Thursday, September 1, 2011

This is not by any means a happy post.

Well HEY there! I made it safe and sound to Nagoya and am currently in my home stay house - the next post I have will include many pictures of where I'm staying. (Get ready, because it's a super nice Japanese-style home!) But first I want to talk about a kind of important issue.

This is not by any means a happy post.

"But Haley! This isn't an important-issue blog, this is a Japan blog!" Well, mysterious voice that's arguing in my head, this has to do with Japan, and it's important, so I can do whatever I want. Also it's my blog. Also stop talking to me, I'm trying to concentrate.

Today I kind of had a...moment. A sad moment. Matt and I were trying to get to the right train so that I could get to the station where my shinkansen (bullet train) was waiting, but to get there it was like a 30-minute trip by local trains. However, the train we were going to take, on the chuo-line, was delayed. And the reason why is really disturbing.

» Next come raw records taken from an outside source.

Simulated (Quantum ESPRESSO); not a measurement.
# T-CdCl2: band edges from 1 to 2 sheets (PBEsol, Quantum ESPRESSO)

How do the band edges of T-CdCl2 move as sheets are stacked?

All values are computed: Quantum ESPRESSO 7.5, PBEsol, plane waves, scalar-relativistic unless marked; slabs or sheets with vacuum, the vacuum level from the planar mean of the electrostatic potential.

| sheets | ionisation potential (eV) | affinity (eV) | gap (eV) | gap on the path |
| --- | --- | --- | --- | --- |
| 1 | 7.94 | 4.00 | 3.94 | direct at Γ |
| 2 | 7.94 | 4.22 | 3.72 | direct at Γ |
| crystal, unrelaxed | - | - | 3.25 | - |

See, in Japan, when someone wants to commit suicide (it happens), people usually do it quietly. Japan has such a respectful nature that even when someone is considering taking their own life, they want to do it in the most convenient way possible for everyone else. They want it to be quiet. They want it to be easy to arrange a funeral, which is hard to do when nobody knows you're going to commit suicide. But mostly, they just want to make sure the people they leave behind don't have a big mess to clean up.

Some people decide to throw away this respectful rules when they decide to take their own life, but that's not really the important part, I don't think. The fact that they're breaking the norm when they do a messy suicide isn't what's important.

Someone took their life by jumping in front of a train on the line I was supposed to take to get to Tokyo station, to get to my bullet train. Matt says it happens all the time, at least a few times a week if not every day.

When he mentioned so casually that someone must have jumped in front of a train ("again") and that's why it was delayed while we tried to rush to get to my bullet train on time, my heart leapt into my throat.

How sad, I think, for someone to believe it's the only way to deal with life, or rather, death. How sad that some people find no reason to live. While other people on the train moan and gripe about how the train will be delayed, how they might not make it to wherever it is they're going on time, I was fighting back tears.

How selfish of those people for thinking that's what's important. Making it to your job, meeting your friend, getting to your train on time. How selfish are we that when someone decides to jump in front of the train, we are more disturbed by their nature to inconvenience us rather than the depression they must have been feeling to do what they did. How sad, how lonely that person must have been. How terrible it must have been for the people to see it happen, sure, but how downright awful it must have been for that man to do as he did.

I feel so sad for him. It actually brings tears to my eyes thinking about it.

Most of you know that I'm atheist. I don't believe in God, don't believe in Hell or Heaven. But even so, to take one's own life seems like such a terrible waste to me. It's just so sad. If only there was a way I could have helped him, to let him know that everything was going to be all right.

I'm in Nagoya. I'm safe and sound and my host mother is talkative and energetic and fun and we're getting along great. I start school in 11 days.

How unimportant all of those things feel when I think about the sadness of the man that took his life today. Almost not making my train, almost being late coming into Nagoya. How unimportant all that seems to be when compared to the importance of a dead man, splattered on the train rails of Tokyo.

It's times like these that I wish I could believe in something so that I could pray for that lost soul. I only hope that my thoughts reach him, and that he doesn't feel he made a terrible mistake.

This is not, by any means, a happy post.